The Glamorous Life
A few years ago, I went on an extensive national book-signing tour for my novel Ai! Pedrito!—the tour in which I set the Guinness World Record for the “largest single-author book signing.” We hit 27 cities in 28 days—and I remember my neighbor grinning when I told her about the upcoming trip. “Oh, how glamorous it must be! 27 cities in 28 days!”
You can always identify the people who don’t travel often….
I’m now sitting in a hotel room in Hollywood, just arrived an hour ago, and will be teaching and presenting an award for the Writers of the Future workshop. Tired, scrounging the reserves of energy, and I know I’ll be done and able to stay home for a few days as of Monday. I’ve been on the road almost non-stop since March 25 for the HELLHOLE AWAKENING tour.

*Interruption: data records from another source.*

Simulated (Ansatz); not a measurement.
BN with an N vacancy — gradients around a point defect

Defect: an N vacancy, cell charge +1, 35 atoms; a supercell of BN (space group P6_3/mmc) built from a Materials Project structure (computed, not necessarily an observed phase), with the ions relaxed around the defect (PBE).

Before I left on the tour, I put in a lot of extra hours at the keyboard to finish my edit of the sixth draft of MENTATS OF DUNE, a 630-page manuscript. I wrapped that up and handed it off to my test readers—and then the test readers met with me for eight hours to go over all their comments on the 850-page manuscript of THE DARK BETWEEN THE STARS, which I would be working on during my tour. I spent several days combing through their marked-up manuscripts, keying in easy changes, pulling out notes of larger rewrites, then got all of those papers together, put the current file on my laptop, and packed my suitcase. I had already packed and shipped out “goodie boxes” of door prizes and giveaway materials for all the bookstore stops on my tour.
Tuesday March 25 I was dropped off at the Denver Airport for an early flight to San Diego, rented the car, got to my hotel, took a quick shower, changed clothes, drove to dinner then went to my evening signing at Mysterious Galaxy Bookstore. Back to the hotel room at 10 PM.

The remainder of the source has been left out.